Week of May 10, 2004


Writer sailed uncharted seas

Noted scholar searched for new lands to preach the word of God


St. Brendan -- Feast Day -- May 16


By TED FITZGERALD
Special to the WCR
Curraheen, Ireland


Attending Mass at St. Brendan's is an experience. The faithful of all ages crowd the little church and are enthusiastic in their responses, particularly when the tradition of reciting the Lord's Prayer in the Irish language is respected.

The name of the church honours a familiar saint, the ancient, seafaring monk who travelled extensively in the North Atlantic, encountering strange phenomena and possibly visiting the New World.

A sailor's mission

The narrow interior of the little church leaves little doubt about the identity of its patron. He is portrayed, the centre of a large, colourful stained glass, gothic, fa‡ade window, standing tall, ancient tiller in hand, in his little boat, swathed in robes against the sea wind.

To the left of the sanctuary, a fine wood carving of the windblown, cowled monk has him in his curragh bearing a cross-topped staff.
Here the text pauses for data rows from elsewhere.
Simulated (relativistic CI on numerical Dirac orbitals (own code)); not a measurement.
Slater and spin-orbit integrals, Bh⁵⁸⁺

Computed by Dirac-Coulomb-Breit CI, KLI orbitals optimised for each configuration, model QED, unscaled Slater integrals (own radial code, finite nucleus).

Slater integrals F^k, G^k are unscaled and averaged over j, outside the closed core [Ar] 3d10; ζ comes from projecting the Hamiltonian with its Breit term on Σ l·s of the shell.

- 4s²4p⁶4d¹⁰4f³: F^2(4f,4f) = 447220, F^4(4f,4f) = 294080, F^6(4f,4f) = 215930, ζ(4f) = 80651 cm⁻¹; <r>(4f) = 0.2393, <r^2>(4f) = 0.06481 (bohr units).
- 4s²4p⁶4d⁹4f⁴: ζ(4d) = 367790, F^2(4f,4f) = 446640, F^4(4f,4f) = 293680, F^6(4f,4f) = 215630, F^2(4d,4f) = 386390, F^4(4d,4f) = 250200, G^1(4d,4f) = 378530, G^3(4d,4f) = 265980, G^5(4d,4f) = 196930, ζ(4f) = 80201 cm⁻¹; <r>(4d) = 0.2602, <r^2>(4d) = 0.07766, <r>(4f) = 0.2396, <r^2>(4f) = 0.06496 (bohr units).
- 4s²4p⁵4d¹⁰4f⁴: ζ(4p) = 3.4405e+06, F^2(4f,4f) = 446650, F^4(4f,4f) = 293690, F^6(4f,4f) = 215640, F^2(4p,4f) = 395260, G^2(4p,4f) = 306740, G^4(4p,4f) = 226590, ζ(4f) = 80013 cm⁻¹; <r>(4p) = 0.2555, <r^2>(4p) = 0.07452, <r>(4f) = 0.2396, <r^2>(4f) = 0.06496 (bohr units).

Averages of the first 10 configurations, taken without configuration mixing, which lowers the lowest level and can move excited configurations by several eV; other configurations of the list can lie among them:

St. Brendan's, in the hamlet of Curraheen, is six km west of Tralee, near the small port of Blennerville, which witnessed the exodus of many famine migrants in the 19th century. The church reposes in the shadow of the massive Slieve Mish Mountains, backbone of County Kerry's Dingle Peninsula. But for groves of trees, people at the front of St. Brendan's would be able to see, across marshlands and the great Bay of Tralee, the birthplace of their patron at Fenit.

The parish is said to have begun when fugitive monks from a nearby monastery that had been destroyed by Cromwell's troops secretly held Mass in area residences or "Stations." Later on, the Eucharist was celebrated on an outdoor "Mass Stone" at Curraheen, then in a crude chapel dedicated to St. Anne.

The present church, much renovated, was built in 1832 and formally acquired its name in 1962 when the tabernacle from St. Brendan's College in Killarney was installed here.

Born in 484, Brendan was educated by some of Ireland's famed holy people, including St. Ita. Of several monasteries that he founded in the west of the island, the largest was at Clonfert where, after 94 years in the service of God, he was buried. A noted scholar, his writings include a Life of St. Bridget. Brendan comes across as not only a daring adventurer and abbey-builder, but as a man of extraordinary faith and confidence in God's protection and the prayers of the Blessed Virgin Mary, as mentioned frequently in his reports of sailing on the uncharted sea.

The saint's voyages, as recounted in the Navigatio Sancti Brendani Abbatis, began when he left Clonfert with 17 fellow monks. Desiring to discover new lands in which to preach the word of God, they sailed in an ox-hide curragh from under a mountain called Brandan's Seat on the north shore of the Dingle Peninsula.

Moving with sail and oars and navigating by the stars, they skirted the northern ocean, reporting encounters with floating pillars of crystal, assaults by hot rocks and a low barren island that moved around.

They reached a "Blessed Land" and lingered there for several years until advised by a mystical, Irish-speaking stranger to return to their homeland.

First New World European?

For years there was debate as to whether Brendan might have reached the coast of North America. Then in 1976, adventurer and writer (The Brendan Voyage) Tim Severin, attempted to replicate the saint's voyage in a similar craft. He made landfall on the Newfoundland coast after a 50 day crossing. En route, his crew observed towering icebergs, volcanic phenomena and large whales, all described more colourfully by Brendan the Navigator.

If Severin's conclusions are correct, the evidence suggests that the patron saint of sailors reached the New World 1,000 years before Columbus and may not have been the first European to have done so.